Vince Gilligan finally addresses the infamous 'Breaking Bad' unsliced pizza debate
This show genuinely had every base covered
It’s a show with a near-endless list of memorable TV moments, but any Breaking Bad fan will recall the angry pizza throw as one of the most iconic.
So adored was the scene – in which a pissed off Walt reacts to Skyler refusing him entry into the house by launching the pizza he’d just bought for her onto the roof – that Vince Gilligan has had to publicly ask people to stop reenacting it on visits to the Albuquerque residence that served as the exterior for the White family home.
That decision to chuck it away is in itself controversial; surely the best way to retaliate would be by scoffing the entire thing for yourself and leaving the empty box on the driveway? But the really big question – and one that has bothered the internet since the episode first aired seven years ago – concerns why the pizza was unsliced. It’s not unusual for a pizza restaurant to let you do your own slicing at the table, but a takeaway? What is this madness?
You don’t need to be a genius to deduce that lobbing a pizza that was sliced would almost certainly cause it to break apart, meaning it would very quickly be raining cheese & tomato. If the writers wanted it to remain intact, then leaving it unsliced was a simple editorial decision – even if doing so is an unspeakable crime in the eyes of the mighty God Pepperoni.
But in the meticulously crafted world of Breaking Bad, things are rarely just left as they are. In a totally different episode, Badger turns up at Jesse’s party with a pile of pizzas – all of them unsliced, just like the one the notorious meth-maker tossed. In the scene, Jesse questions why they hadn’t been cut, which sounded very much like a clever callback intended to clear up any remaining confusion.
As suspected, it was no coincidence. In Vince Gilligan’s recent Reddit AMA a curious fan asked, “Was Badger and Skinny Pete's conversation at Jesse's party about the pizzas not being sliced written in after the fact to explain how Walter’s pizza landed on the roof intact? Everyone knows a sliced pizza would have come apart.”

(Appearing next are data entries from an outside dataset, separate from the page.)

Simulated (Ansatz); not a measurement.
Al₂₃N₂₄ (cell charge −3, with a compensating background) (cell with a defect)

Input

Gilligan’s response cleared up an lingering doubt once and for all:
“Yes! We had a long discussion before we shot the pizza on the roof scene about whether or not the pizza should be sliced—because, as all you physicists know, a thrown, sliced pizza would come apart due to centrifugal force or angular momentum (or something like that). And yet, you're right: no self-respecting pizza parlor sells an unsliced pizza. So we figured we needed to explain it (in the "They pass the savings on to you" scene), or else face our audience's righteous wrath!”
If only every show on the telly had the same approach to loose ends.